The PASS Summit keynote today was given by Dr Rimma Nehme, a colleague of PASS favourite Dr David DeWitt, who gave a great talk on cloud databases. A recording of the keynote will I’m sure be posted somewhere to view if you weren’t able to watch it live – it was an excellent presentation, I learned a lot and I recommend you watch it. However, the technical content of today’s presentation is not what I want to talk about here.
Sitting on the blogger’s table yesterday and today, I realised something about tech marketing in general and the challenges that Microsoft faces in marketing its cloud-first, BI-heavy strategy to its existing SQL Server customers. Let’s imagine you knew nothing about SQL Server, Microsoft, PASS and so on. If you looked at the reactions on Twitter (which I think are representative of the reactions of the SQL Server community as a whole) to yesterday’s keynote and today’s keynote, you would have seen a big difference. Yesterday there was a mixture of supportive comments and the snarking/complaining/moaning that has become common in PASS keynotes. Now it’s hard to put your own opinions on Microsoft’s strategy and how MVPs should behave on Twitter to one side, but if you can then you have to admit that the negative reactions represent a gigantic marketing failure. Some people, a lot of people, are unhappy with the message that Microsoft is putting across. Part of me wants people not to be unhappy – and I’m sure lots of people at Microsoft are equally frustrated – because I can see the logic behind Microsoft’s decisions, but wanting people to change their minds is not the same thing as persuading people to change their minds.

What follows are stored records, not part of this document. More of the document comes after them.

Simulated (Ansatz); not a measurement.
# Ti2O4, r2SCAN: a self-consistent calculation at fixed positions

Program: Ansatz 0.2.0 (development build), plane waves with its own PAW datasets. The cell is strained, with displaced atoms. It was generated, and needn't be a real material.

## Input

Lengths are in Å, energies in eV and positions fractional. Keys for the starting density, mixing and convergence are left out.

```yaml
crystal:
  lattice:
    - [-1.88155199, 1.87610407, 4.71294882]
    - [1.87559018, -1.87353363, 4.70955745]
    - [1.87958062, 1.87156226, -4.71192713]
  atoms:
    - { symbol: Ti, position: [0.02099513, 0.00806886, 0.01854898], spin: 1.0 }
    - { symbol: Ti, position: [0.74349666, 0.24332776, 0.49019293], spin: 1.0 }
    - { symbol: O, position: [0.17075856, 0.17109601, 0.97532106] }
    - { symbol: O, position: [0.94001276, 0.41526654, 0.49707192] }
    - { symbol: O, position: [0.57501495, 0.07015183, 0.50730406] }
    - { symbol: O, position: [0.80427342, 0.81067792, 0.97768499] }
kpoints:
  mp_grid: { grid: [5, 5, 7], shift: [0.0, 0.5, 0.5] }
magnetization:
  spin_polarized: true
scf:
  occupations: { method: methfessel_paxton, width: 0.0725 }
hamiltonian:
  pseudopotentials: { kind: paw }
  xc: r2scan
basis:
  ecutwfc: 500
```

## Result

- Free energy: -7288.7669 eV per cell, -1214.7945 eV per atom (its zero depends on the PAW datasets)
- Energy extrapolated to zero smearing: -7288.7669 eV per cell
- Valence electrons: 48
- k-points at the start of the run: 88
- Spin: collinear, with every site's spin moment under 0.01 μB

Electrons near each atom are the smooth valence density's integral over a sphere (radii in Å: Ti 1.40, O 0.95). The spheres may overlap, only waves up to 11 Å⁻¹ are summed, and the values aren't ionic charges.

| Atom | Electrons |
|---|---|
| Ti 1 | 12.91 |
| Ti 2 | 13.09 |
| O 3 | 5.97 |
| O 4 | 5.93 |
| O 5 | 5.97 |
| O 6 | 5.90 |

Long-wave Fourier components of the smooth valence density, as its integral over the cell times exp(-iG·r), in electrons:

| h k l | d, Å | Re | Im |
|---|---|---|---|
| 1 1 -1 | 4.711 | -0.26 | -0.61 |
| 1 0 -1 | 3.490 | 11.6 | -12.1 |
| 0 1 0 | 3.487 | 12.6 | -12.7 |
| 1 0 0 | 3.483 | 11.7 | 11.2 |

In contrast, the reaction on Twitter to Dr Nehme’s talk today was overwhelmingly positive. The same people who were unhappy yesterday were respectful and attentive today. There was a standing ovation at the end. But what was the topic? The cloud! Isn’t the cloud the root of all evil? Why were the reactions so different? Well, you say, this was technical education, not marketing. It was indeed technical education, but let me be clear: today’s keynote was just as much a marketing presentation as yesterday’s keynote. The difference is that it was highly effective marketing for the cloud, rather than a ham-fisted attempt to ram the cloud down people’s throats. Truly effective marketing is not obvious as marketing; truly effective marketing of this kind is something that the intended audience actively enjoys (and I’m not saying this is done as some kind of cynical deception – today’s audiences are too aware for anything insincere to succeed). Today’s keynote did more for the perception of Microsoft’s cloud strategy in its target audience than anything else I have seen recently. The other confusing aspect of this is that the ineffective marketing here is the work– I assume – of marketing professionals – whereas the effective marketing has been done by someone who is clearly One Of Us (although she mentioned at the beginning of her presentation, I think, that she had an MBA as well as a laundry list of other impressive qualifications) and not a marketing professional.
So what can we, and more importantly Microsoft, learn from this? It’s that if you want to do effective marketing to a technical audience you have to talk tech to them. Speak to them as equals in a language they understand, and provide strong technical reasons to back up what you’re saying. Traditional marketing that relies on theatre and pizzazz and that has no substance is actually counter-productive and damaging. The good news is that Microsoft does have a lot of people who instinctively understand this. I have always felt that Buck Woody is a true technical marketing genius, quite apart from his many other accomplishments. Donald Farmer is too, and that’s why so many people saw his leaving Microsoft as a significant blow for Microsoft BI. I’m not arguing that Microsoft fire its marketing department and let the techies handle marketing itself because that’s clearly never going to happen, I doubt the techies would want to do that job full-time, and let’s face it the techies would be equally inept at marketing but in different ways. What needs to happen is that the marketing professionals at Microsoft understand that their current, very traditional strategy is failing and that it should be replaced with an entirely new approach. The evidence from PASS is that the content itself is not the problem, it’s the way it is being presented.